New York, Manhattan, Metropolitan, Municipal, Knickerbocker and Harlem gas companies merged in 1884.
The history of Con Edison includes stories of work crews from New York City’s many competing gas companies digging up lines of rivals — and literally battling for customers, giving rise to the term “gas house gangs.”

Competing New York City manufactured gas companies provided lighting beginning in 1823. This 1873 “bird’s eye view” illustrates New York and Brooklyn. The Brooklyn Bridge, under construction from 1870 to 1883, is at right. Image courtesy Library of Congress.
Still among the nation’s largest gas utility companies, Consolidated Edison, Inc. — known as “Con Edison” or “Con Ed” — began on November 11, 1884, when six New York City gaslight companies merged (New York, Manhattan, Metropolitan, Municipal, Knickerbocker, and Harlem).
Public street lamps used manufactured gas to illuminate Baltimore, Maryland, in 1817, making the Gas Light Company of Baltimore the first U.S. commercial gas lighting company. A manufacturing plant distilled tar and wood to create the gas.
In Pennsylvania, employees of the newly formed Philadelphia Gas Works in 1836 ignited 46 “coal gas” lights along the city’s Second Street (learn more in Illuminating Gaslight).
New York City’s giant utility can trace its roots to more than six decades earlier, beginning with the New York Gas Light Company, which provided manufactured gas (also called town gas) by distilling coal.
New York City Gas Light
“Before the Brooklyn Bridge spanned the East River, before the Statue of Liberty first graced New York Harbor, and before skyscrapers rose above New York City’s streets, the utility companies that would eventually become Con Edison were already building the energy infrastructure needed to fuel and sustain the city’s growth,” notes a company historian.

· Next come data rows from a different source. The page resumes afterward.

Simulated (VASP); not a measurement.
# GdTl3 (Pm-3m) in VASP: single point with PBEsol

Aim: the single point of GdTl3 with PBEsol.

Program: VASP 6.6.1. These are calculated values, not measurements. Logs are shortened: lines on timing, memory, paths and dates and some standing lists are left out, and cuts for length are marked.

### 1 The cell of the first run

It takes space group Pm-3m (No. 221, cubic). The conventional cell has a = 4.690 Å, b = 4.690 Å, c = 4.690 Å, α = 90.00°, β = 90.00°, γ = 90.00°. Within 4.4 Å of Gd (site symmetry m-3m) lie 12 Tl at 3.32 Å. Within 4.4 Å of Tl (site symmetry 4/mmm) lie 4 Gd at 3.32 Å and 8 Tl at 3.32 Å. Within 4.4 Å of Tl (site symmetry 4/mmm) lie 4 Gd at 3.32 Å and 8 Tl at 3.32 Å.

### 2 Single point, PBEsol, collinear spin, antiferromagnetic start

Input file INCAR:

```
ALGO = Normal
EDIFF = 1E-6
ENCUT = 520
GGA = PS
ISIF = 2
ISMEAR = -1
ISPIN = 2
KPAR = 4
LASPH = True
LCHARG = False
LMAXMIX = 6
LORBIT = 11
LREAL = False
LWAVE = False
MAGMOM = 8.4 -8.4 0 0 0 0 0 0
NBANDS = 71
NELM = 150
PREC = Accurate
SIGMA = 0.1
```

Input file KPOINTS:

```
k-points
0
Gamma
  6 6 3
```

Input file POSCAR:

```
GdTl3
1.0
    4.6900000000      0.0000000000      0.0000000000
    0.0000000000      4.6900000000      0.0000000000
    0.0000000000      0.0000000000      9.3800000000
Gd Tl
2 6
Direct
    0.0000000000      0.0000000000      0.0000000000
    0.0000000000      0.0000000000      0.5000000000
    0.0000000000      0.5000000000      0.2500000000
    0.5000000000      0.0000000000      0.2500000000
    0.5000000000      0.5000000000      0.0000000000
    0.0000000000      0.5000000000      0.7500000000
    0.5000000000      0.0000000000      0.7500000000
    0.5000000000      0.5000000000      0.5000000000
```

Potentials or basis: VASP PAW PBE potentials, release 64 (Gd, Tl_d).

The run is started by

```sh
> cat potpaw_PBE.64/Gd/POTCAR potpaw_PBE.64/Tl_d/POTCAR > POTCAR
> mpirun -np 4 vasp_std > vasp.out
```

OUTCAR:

First published in 1850 as the population of New York topped 500,000, reporter George Foster’s New York by Gas-Light featured bowling alleys, dance halls, saloons, and theaters.
In 1823, New York Gas received a charter from the New York State Legislature to serve all of Manhattan south of an east-west line created by Grand, Sullivan, and Canal Streets.
“Like most early gas companies, New York Gas would focus its efforts on street lighting, in this case, supplementing or replacing the whale oil lamps that were installed by the city beginning in the 1760s,” according to Con Edison. Manufacturing gas from coal, the Manhattan Gas Light Company in 1833 began to provide service to Manhattan above Grand and Canal streets.
Rapidly expanding use of gaslight brought a municipal nightlife as the population of New York topped 500,000 by 1950 — the year newspaper reporter George Foster published New York by Gas-Light and Other Urban Sketches: With Here and There a Streak of Sunshine.
“Foster expressed optimism about the future of the great metropolis, yet he worried about the growing divide between rich and poor,” noted a 2012 exhibit at the Library Company of Philadelphia, America’s oldest cultural institution, founded in 1731 by Benjamin Franklin.
Gas House Gangs
Another New York City “coal gas” company came on the scene in 1855 when the Harlem Gas Light Company received a city franchise to serve customers north of 79th Street. In 1858, the Metropolitan Gas Light Company got a city-wide charter and went into direct competition with the existing gas companies.
More companies organized, including New York Mutual Gas Light in 1866 and the Municipal Gas Light Company in 1876. “With six major gas companies serving New York City, the streets were constantly being torn up by one company or another installing or repairing their own mains — or removing those of a rival,” explains the Con Edison website.
From time to time, work crews from competing companies would inadvertently meet on the same street and literally battle for customers, adding a new urban phrase, “gas house gangs.”

The laying of first electric cables in 1882 (for Thomas Edison) came decades after manufactured gas lines. Conflicts between crews from competing gas companies gave rise to the term “gas house gangs.”
“In May 1880, the city’s major gas companies reached an agreement on the price of gas and ended the construction of competitive mains,” the website adds. “It was a business arrangement that would be unlawful today but was legal and sensible at the time.”
Electrification of New York
Just as company executives were looking forward to the financial stability and profitability the agreement would bring, a new problem was just beginning.
In December 1879, Thomas Edison had demonstrated his newest invention — the incandescent light bulb. As electric lamps quickly became the light of choice (replacing gas and kerosene lamps), the New York gas companies countered by finding new uses for their product, especially using gas for heating and cooking.
But the future survival of the gas business seemed to depend on joining forces. Consolidated Gas Company would result from the November 11, 1884, merger of New York, Manhattan, Metropolitan, Municipal, Knickerbocker, and Harlem gas companies.
Through the years, the company acquired more manufactured gas — and natural gas — ventures along with electric companies (including Edison’s) to serve New York City and Westchester County. It became Consolidated Edison Company of New York in the mid-1930s.
“By 1932, New York Edison’s parent company, Consolidated Gas, was the largest company in the world providing electrical service,” concludes the company website. “In 1936, with electric sales far ahead of gas sales, Consolidated Gas changed its name to the Consolidated Edison Company of New York, Inc.”
In 2020, Con Ed distributed steam, electricity, and natural gas to more than one million customers in Manhattan, the Bronx, Queens, and most of Westchester County. More than 4,200 miles of gas mains and nearly 400,000 service pipes transported natural gas from fields in Texas, Louisiana, and the Gulf of Mexico.
Learn about the history of New York’s petroleum industry — which began in 1865 — at the Pioneer Oil Museum of New York in Bolivar.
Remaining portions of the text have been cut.